Turkish Foreign Ministry exhibition aims to highlight joint history with Armenians
Emine Kart - ANKARAAn exhibition illustrating eight-centuries of Turkish-Armenian relations and hosted in Istanbul by the Turkish Foreign Ministry has been extended due to due to overwhelming interest, with Turkish diplomats expressing the desire to look at Turkish-Armenian relations from a humane perspective.
Armenian diaspora around the world widely describes itself as “scattered like pomegranate seeds across the world.”
“In the process started in the Prime Ministry of our president with his condolence message dated April 23, 2014, and our prime minister’s statements in 2015 within the framework of our country’s humanitarian and constructive stance in the context of Turkish-Armenian relations, messages aimed at strengthening the ties of friendship between the two peoples are being expressed on every occasion and steps compatible with this rhetoric are being taken,” Turkish diplomatic sources told Hürriyet Daily News this week, referring to Turkey’s first-ever statement offering condolences to the descendants of slain Ottoman Armenians on April 23, 2014, just a day before the 99th anniversary of the mass killings at the hands of the Ottoman Empire during World War I.
‘Focusing on the experience of living together instead of 1915’
“In light with this rhetoric, the exhibit aims to highlight facts concerning the joint history of the two peoples and their experience of living together instead of degrading Turkish-Armenian relations into a debate circling around the 1915 incidents,” the same diplomatic sources, speaking under customary condition of anonymity, said.
On Jan. 20, 2015, a day after the eighth anniversary of the assassination of Turkish-Armenian journalist Hrant Dink, Prime Minister Ahmet Davutoğlu called on all Armenians to jointly seek ways to resolve their historical differences with Turkey, stressing that it is a must for Turks and Armenians to “engage in humane relations and to recognize each other in light of 800 years of common history.”

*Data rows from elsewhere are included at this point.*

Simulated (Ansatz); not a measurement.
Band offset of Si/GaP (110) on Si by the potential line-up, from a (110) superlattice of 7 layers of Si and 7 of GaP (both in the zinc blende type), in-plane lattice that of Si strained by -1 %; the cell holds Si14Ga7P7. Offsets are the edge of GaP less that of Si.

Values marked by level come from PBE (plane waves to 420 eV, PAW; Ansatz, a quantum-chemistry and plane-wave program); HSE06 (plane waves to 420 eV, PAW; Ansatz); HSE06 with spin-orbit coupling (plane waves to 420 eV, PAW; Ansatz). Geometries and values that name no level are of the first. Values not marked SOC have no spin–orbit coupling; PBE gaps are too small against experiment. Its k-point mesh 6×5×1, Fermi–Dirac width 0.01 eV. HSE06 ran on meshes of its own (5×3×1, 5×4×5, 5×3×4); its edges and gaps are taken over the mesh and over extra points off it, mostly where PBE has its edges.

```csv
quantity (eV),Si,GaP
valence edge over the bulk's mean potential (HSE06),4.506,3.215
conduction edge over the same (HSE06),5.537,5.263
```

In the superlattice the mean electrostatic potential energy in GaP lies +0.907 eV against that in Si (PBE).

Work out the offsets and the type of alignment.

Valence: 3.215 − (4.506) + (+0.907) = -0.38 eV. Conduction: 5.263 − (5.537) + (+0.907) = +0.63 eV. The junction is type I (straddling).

An inauguration ceremony was held in the Tophane-i Amire Culture and Arts Center of Mimar Sinan University of Fine Arts for “With the Intention of the Pomegranate: It’s Time for Remembering, Not Forgetting in Turkish-Armenian Relations” on April 6, with participation of Deputy Foreign Minister Naci Koru as well as of Aram Ateşyan, the acting head of the Armenian Patriarchate of Turkey; Levon Zekiyan of the Apostolic Administrator of the Armenian Archieparchy of Istanbul; Hansjörg Haber, the head of the Delegation of the European Union to Turkey, and senior diplomats from the consulate generals of France, Italy and the United States in Istanbul.
A pomegranate, Anatolia and ‘the other’
“We would like to highlight the message of ‘unity in diversity’ as expressed by the symbol of ‘pomegranate’, by presenting the cultural richness of Anatolia, a meeting point of ancient civilizations,” Deputy Foreign Minister Koru said during the inauguration, where the Istanbul Turkish Music State Ensemble played a selection of pieces that Armenian composers contributed to classical Turkish music during the Ottoman period, while world-renowned Armenian-American musician Ara Dinkjian provided a musical feast for the audience with his compositions.
“Because we know that, as long as we manage to establish direct relations between people, we will remember that nothing related to this geography is strange and no one is the ‘other’ to us,” Koru said at the time.
According to “Armenian Food: Fact, Fiction & Folklore” (2006) by Irina Petrosian & David Underwood, the pomegranate is one of the most recognizable symbols of Armenia. In Armenian mythology, it symbolizes fertility and good fortune. “In fact, it has turned into a national cliché,” say Petrosian and Underwood, noting that the pomegranate is a commonly used theme in Armenian art and culture including cuisine.
The Foreign Ministry plans to open the same exhibition in “significant centers abroad” in the upcoming period, the diplomatic sources said.